Coalesce 2023: The Event for dbt Practitioners
Coalesce is an annual conference hosted by dbt Labs for the purpose of advancing the discipline of analytics engineering and the building of the modern data stack.
If the previous sentence was somewhat incomprehensible to you, let’s take a look at what it means:
dbt is an open-source framework in which to apply the principles of software engineering to the transformation of data – namely portability, modularity, version control, continuous integration & continuous deployment (CI/CD), testing, and documentation. dbt has quickly become the standard tool for data transformation and is currently used in over 30,000 organizations to generate millions of data models.
Analytics engineering is the practice of using dbt and other tools to transform the data in a data warehouse – in other words, taking raw data, cleaning, combining, manipulating, and documenting them, and creating models with useful data for end users.

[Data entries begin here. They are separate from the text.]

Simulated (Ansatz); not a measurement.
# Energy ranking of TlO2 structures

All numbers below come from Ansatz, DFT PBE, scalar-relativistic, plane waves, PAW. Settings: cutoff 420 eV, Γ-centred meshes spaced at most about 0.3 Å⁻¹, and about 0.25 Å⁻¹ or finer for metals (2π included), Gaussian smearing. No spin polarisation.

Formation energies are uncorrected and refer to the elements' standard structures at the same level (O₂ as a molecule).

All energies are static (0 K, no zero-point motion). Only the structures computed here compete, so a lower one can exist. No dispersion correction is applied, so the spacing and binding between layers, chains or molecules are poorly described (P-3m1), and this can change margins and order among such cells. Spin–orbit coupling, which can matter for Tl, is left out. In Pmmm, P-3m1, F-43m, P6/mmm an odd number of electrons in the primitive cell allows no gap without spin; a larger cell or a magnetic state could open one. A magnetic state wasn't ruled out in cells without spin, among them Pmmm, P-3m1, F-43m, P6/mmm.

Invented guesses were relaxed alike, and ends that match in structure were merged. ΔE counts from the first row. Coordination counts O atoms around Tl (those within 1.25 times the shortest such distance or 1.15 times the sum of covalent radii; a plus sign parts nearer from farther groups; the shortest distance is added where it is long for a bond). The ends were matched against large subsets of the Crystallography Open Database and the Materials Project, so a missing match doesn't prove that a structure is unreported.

At Brooklyn Data Co. (BDC), we’ve observed that while dbt is increasingly adopted by data teams across every industry, we’re now seeing dbt being used as integral components of large enterprise data architectures. The inherent complexity of these architectures has made dbt more challenging to implement successfully at scale.
Which is why it was no surprise that a main focus of this year’s Coalesce conference was “dbt at scale.” Many of dbt Labs’ product announcements included features to enable better collaboration and more rapid development, and unlock deployment on large-scale architectures.
- Multi-project architecture, also known as dbt Mesh
- A project in dbt is a top-level structure which defines the file paths, database connection, project name, product version, and other configurations. dbt Mesh is an architectural approach which provides features to enable the integration of multiple dbt projects within an organization. For example, if an organization has separate data sources or workflows, these can be grouped into different dbt projects that can reference each other. Further, dbt now has governance features which enable access controls for different projects as well as data contracts so that model changes don’t break downstream processes.
- dbt Explorer
- The dbt docs interface has been revamped and improved in dbt Explorer, allowing a more performant interface with greater searchability. dbt Explorer will also reflect the improvements made in dbt Mesh by displaying global, cross-project model lineage.
- A revamped, re-released semantic layer
- Having acquired the start-up Transform earlier this year, dbt Labs has revised dbt’s earlier semantic layer with one powered by MetricFlow. This enables defining consistent, reliable metrics within a dbt project and then using provided integrations for using those metrics within Tableau, Google Sheets, and a number of other platforms. More complex metrics are also enabled by this change, as well as joins across tables in the metric definitions.
In addition to product announcements and workshops, the conference included sessions presented by data practitioners who have implemented dbt at their workplaces and by vendors who have provided for dbt integration within their data platforms. These presentations ranged from bootstrapping a data stack for a small organization to refactoring a data stack processing 6TB of data each day – for the latter, we were proud to have the Brooklyn Data Co. team credited for some of the project’s success!
As an Analytics Engineer and a first-time Coalesce attendee, I found the conference to be extremely valuable for professional development. With each presentation I found myself thinking of Brooklyn Data Co. clients who will benefit from new features such as dbt Mesh, as well as new methods such as optimizing dbt configurations to reduce database costs. Of course, it was also great to meet my colleagues and to spend time socializing and getting to know one another!